How to demonstrate the equality of these integral representations of $\pi$?

Each of the three following definite integrals are well known to have the same value of $\pi$: $$\int_{-1}^1\frac{1}{\sqrt{1-x^2}}\,\mathrm{d}x=2\int_{-1}^1\sqrt{1-x^2}\,\mathrm{d}x=\int_{-\infty}^{\infty}\frac{1}{1+x^2}\,\mathrm{d}x=\pi.$$

I like taking the first definite integral as the definition of $\pi$, since it represents half the circumference of the unit circle. The second integral obviously represents the area of the unit circle, but as an exercise I wanted to prove its equality with integral #1 using just elementary integration rules. I was successful once I tried integrating by parts:

$$\begin{align} \int\sqrt{1-x^2}\,\mathrm{d}x &=x\sqrt{1-x^2}-\int\frac{-x^2}{\sqrt{1-x^2}}\,\mathrm{d}x\\ &=x\sqrt{1-x^2}+\int\frac{1}{\sqrt{1-x^2}}\,\mathrm{d}x-\int\frac{1-x^2}{\sqrt{1-x^2}}\,\mathrm{d}x\\ &=x\sqrt{1-x^2}+\int\frac{1}{\sqrt{1-x^2}}\,\mathrm{d}x-\int\sqrt{1-x^2}\,\mathrm{d}x\\ \implies2\int\sqrt{1-x^2}\,\mathrm{d}x&=x\sqrt{1-x^2}+\int\frac{1}{\sqrt{1-x^2}}\,\mathrm{d}x\\ \implies2\int_{-1}^1\sqrt{1-x^2}\,\mathrm{d}x&=\int_{-1}^1\frac{1}{\sqrt{1-x^2}}\,\mathrm{d}x. \end{align}$$

Having accomplished this much, I decided I'd like to demonstrate the equality of these two integrals to $\int_{-\infty}^{\infty}\frac{1}{1+x^2}\mathrm{d}x$ as well, in a similarly elementary manner, but I'm stumped as to what to try. Can anyone suggest a substitution or transformation that demonstrates their equality?

These are both immediate using two subsitutions. Everything is even, so split all of them at $0$.

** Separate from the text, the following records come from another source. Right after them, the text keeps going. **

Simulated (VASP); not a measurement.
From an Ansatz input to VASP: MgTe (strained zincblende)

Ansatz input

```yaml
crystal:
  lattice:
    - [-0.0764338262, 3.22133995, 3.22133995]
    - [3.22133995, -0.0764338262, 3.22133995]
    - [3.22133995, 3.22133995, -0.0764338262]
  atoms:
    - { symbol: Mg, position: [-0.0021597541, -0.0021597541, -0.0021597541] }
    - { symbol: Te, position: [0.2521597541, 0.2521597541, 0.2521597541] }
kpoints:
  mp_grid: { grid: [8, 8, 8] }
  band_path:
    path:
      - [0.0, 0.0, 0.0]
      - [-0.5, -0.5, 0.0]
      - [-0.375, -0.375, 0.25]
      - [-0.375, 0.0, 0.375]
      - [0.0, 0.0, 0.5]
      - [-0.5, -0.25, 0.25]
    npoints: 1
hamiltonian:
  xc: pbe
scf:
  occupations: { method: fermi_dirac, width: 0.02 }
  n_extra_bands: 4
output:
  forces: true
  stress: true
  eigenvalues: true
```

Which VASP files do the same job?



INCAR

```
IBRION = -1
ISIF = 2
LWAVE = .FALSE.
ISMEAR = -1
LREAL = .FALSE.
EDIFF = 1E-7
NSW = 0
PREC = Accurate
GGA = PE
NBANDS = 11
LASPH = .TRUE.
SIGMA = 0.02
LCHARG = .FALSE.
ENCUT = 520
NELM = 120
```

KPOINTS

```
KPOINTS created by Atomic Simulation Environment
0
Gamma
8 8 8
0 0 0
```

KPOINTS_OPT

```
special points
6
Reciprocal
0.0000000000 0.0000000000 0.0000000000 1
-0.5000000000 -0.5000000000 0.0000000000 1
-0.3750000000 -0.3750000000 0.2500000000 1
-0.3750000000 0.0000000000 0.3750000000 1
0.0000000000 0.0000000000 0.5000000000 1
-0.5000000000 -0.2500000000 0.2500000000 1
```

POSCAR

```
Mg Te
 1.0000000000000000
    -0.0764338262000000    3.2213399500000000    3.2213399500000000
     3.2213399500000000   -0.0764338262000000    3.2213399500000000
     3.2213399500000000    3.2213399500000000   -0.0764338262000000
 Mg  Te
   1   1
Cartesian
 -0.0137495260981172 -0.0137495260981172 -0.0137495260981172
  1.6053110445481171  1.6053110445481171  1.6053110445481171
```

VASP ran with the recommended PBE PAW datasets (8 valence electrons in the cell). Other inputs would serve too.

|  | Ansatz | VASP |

$$\begin{aligned} t=\sqrt{1-x^2}:\quad\int_0^1 \frac{dx}{\sqrt{1-x^2}}= \int_0^1 2\sqrt{1-t^2}\,dt\end{aligned}$$

And:

$$\begin{aligned} t=\frac{x}{\sqrt{1-x^2}}:\quad\int_0^{1} \frac{dx}{\sqrt{1-x^2}}= \int_0^{\infty}\frac{dt}{1+t^2}\end{aligned}$$

If in the third integral you let $x=\tan(t)$, you get

$$ I_3 = \int_{-\pi/2}^{\pi/2} 1 dt. $$

If, in the second integral, you do the substitution $x=\sin(u)$, you get $$ I_2 = 2\int_{-\pi/2}^{\pi/2} \cos^2 t ~ dt. $$

Alternatively, substitute $x = \cos(u)$ to get $$ I_2 = 2\int_{-\pi/2}^{\pi/2} \sin^2 t ~ dt. $$

So combining these last two,

$$ I_2 = \frac{1}{2} \left (2\int_{-\pi/2}^{\pi/2} \sin^2 t ~ dt + 2\int_{-\pi/2}^{\pi/2} \sin^2 t ~ dt \right) \\ = \frac{1}{2} \left (2\int_{-\pi/2}^{\pi/2} \sin^2 t + \cos^2 t~ dt \right) \\ = \int_{-\pi/2}^{\pi/2} 1~ dt $$

hence the second and third integrals are equal, as you wanted.

Not completely satisfactory, but a shift from integrating from $-1$ to $1$ to integrating from $-\infty$ to $\infty$ is likely to involve something like a tangent substitution in general, so it's not too surprising to see this route work out.

Let $x = \sin \theta, \int_{-1}^1 \frac{1}{\sqrt{1-x^2}} dx = 2\int_{0}^1 \frac{1}{\sqrt{1-x^2}} dx = 2 \int_0^{\pi/2} \frac{1}{\cos\theta} d\sin\theta =\pi$

$\int_{-\infty}^{\infty}\frac{1}{1+x^2}dx = \int_{-\infty}^{\infty} d \left(\tan^{-1}x \right) =\int_{-\pi/2}^{\pi/2} dy = \pi, where \quad y=\tan^{-1}x$